Tuesday, July 8, 2025

Beach Boys 1: Surfin’ Safari

The legend of the Beach Boys began modestly, with a novelty song about surfing that few could have dreamed would kick off careers that would last decades. Equally unlikely was the band’s name, almost arbitrarily concocted to help sell the one record. Naturally, any follow-ups would have be along the same theme, right?

The Beach Boys were a family affair, led by middle-class musical genius Brian Wilson, with his younger brothers in the band, their cousin Mike Love singing most of the lead vocals, and a friend helping out on guitar. They played basic rock ‘n roll, but with the added bonus of multipart harmonies influenced by doo-wop and the Four Freshmen. Something else to consider was just how young these kids were. Brian had just turned 20; Mike was 21 (and already losing his hair). Lead guitarist Carl Wilson was not yet 16, drummer Dennis Wilson not yet 18, and rhythm guitarist David Marks had just turned 14. And they made a pretty rockin’ little combo.

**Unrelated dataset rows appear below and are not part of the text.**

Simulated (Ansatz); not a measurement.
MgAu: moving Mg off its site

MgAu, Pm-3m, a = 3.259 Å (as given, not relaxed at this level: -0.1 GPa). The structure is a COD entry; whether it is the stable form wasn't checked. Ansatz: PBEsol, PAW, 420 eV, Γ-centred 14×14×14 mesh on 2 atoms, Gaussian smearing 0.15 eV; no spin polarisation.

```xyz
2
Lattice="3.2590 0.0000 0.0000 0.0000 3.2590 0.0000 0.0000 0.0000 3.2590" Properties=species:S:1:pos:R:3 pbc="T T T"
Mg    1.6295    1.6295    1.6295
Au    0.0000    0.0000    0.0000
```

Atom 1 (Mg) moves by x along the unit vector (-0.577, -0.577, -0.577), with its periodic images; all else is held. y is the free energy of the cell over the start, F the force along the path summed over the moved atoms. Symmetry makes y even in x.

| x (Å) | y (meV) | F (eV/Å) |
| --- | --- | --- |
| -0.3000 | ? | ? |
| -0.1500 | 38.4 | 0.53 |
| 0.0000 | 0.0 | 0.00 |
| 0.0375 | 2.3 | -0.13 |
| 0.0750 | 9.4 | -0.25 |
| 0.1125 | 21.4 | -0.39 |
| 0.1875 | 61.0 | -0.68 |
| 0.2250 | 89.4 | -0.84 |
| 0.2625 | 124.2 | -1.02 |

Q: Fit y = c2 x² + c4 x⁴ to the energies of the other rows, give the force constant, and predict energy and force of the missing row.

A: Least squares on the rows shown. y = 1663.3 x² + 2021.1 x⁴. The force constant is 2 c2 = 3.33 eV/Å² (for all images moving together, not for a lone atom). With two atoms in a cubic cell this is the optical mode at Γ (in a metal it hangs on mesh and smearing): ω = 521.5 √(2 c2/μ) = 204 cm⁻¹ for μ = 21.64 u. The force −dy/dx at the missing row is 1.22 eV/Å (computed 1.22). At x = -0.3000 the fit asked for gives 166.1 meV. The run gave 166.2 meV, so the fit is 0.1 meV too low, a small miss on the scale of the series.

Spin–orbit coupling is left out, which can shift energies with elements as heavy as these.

Despite the strides made by Frank Sinatra and Johnny Mathis in the evolution of the long-playing record, in 1962 albums basically collected hit singles, their B-sides, and whatever else hurriedly recorded to fill up two sides. The dozen tracks on Surfin’ Safari filled that requirement, but as Brian was determined to make great records that would endure as art, he tried harder than most people under the thumb of a manager—who was also his and his brothers’ father, as well as the singer’s uncle—and the producers more concerned with simple commerce than whether the album was any good. Brian cared about the kids who would buy and listen to his records, because he was one of them.

While Brian wrote and arranged all the music, he had help in the lyrical department, mostly from Mike, and also from one Gary Usher, an aspiring musician who would one day become a producer of note. For now, he would help Brian concoct the vignettes that would support the cover photo of wholesome suburban white boys in search of the next wave, or maybe a beach bunny or five to keep them company on the shore.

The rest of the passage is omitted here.